Firm News July 6, 2026
Navigating the Data Center Construction Boom: Key Takeaways From Troutman Pepper Locke’s Three-Part Webinar Series
Key Points
- Available near-term power is the most important consideration in data center site selection, with projects requiring hundreds of megawatts or even gigawatts amid growing grid congestion and interconnection delays.
- Air permitting is a critical-path issue for data centers containing emitting structures, with permit timelines ranging from months to years depending on the permit category and jurisdiction.
- Lenders require a bankable project and evaluate four key factors: power and interconnection availability, creditworthiness of all parties, project budget and capital timing, and future revenue stability — with hyperscaler tenants providing significantly more lender comfort than less established counterparties.

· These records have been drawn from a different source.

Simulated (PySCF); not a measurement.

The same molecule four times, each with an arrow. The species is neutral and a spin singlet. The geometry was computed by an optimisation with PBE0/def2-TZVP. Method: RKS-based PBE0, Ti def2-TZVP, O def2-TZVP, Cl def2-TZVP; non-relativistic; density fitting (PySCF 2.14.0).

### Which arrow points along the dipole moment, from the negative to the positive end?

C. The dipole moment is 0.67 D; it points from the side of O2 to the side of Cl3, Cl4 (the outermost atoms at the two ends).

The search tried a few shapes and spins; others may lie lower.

- Supply chain constraints on critical components — including transformers, switchgear, GPUs, and generators — are driving sourcing creativity, such as developers placing deposits and entering reimbursement agreements with hyperscaler tenants well before leases are finalized.
- With approximately 3,000 data center projects projected in the U.S. through 2030, labor shortages and schedule pressure are structural features of the current market, necessitating flexible contract pricing, phased construction strategies, and robust risk allocation and dispute resolution provisions.
Global data center investment is projected to reach $6.7 trillion by 2030, including $2.7 trillion in the U.S. Troutman Pepper Locke recently concluded a three-part series examining the legal, financial, and operational complexities of the booming data center construction industry. The series brought together practitioners from the firm’s construction, real estate, energy, and environmental groups to address all aspects of data center development, including power and energy considerations, site selection, permitting, financing, construction execution, and risk allocation. We are pleased to highlight key themes and practical takeaways from the series.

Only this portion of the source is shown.